The global financial crisis had nothing to do with “black swans” or “fat tails,”or even “black swans with fat tails.” As the Basel Committee on Banking Supervision said last year, financial regulations were too micro-prudential. They argued rules didn’t think enough about the economic cycle, the credit cycle, liquidity and funding, and didn’t focus enough on systemically important institutions.
That was a strong and admirably quick analysis from regulators and supervisors to identify what went wrong during the financial crisis. However, the problem with blaming the financial system and regulations is that it does nothing to capture the imagination of taxpayers who have been left to fork out trillions to bail out bankers. They do not want to hear about what went wrong with the system. They want retribution!

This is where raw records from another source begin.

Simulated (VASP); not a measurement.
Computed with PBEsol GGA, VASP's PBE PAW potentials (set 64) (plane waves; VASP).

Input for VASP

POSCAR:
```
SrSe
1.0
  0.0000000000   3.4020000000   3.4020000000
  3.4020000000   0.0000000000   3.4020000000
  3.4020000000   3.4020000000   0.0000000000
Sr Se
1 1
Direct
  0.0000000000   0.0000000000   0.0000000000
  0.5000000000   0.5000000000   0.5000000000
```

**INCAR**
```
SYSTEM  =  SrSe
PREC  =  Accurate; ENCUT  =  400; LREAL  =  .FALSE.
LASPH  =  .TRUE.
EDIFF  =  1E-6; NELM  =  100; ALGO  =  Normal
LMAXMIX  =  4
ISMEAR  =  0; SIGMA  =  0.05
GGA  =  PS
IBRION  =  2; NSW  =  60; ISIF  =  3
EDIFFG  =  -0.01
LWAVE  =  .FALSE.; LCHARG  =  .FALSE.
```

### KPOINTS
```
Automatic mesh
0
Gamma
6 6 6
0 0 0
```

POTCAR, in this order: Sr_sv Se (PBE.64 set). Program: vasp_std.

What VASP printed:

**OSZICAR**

What we are now seeing is politicians, as they do in every crisis, adopting what I call the “bad apple theory.” This theory says a crisis was not the fault of the system or cycle, but was caused by bad bankers selling bad products to bewildered consumers out of bad jurisdictions.
It’s a popular idea because it gives you someone to blame. Unfortunately, it leads to the wrong analysis and reforms. Yet, if financial crises were caused by the bad apple theory, they would have occurred randomly throughout history. But financial crashes are not random. There is, of course, mischief in finance. But, as Warren Buffet said, “You only find out who is swimming naked when the tide goes out.” People swim naked in finance all the time, but they don’t cause the crash – the crash reveals them.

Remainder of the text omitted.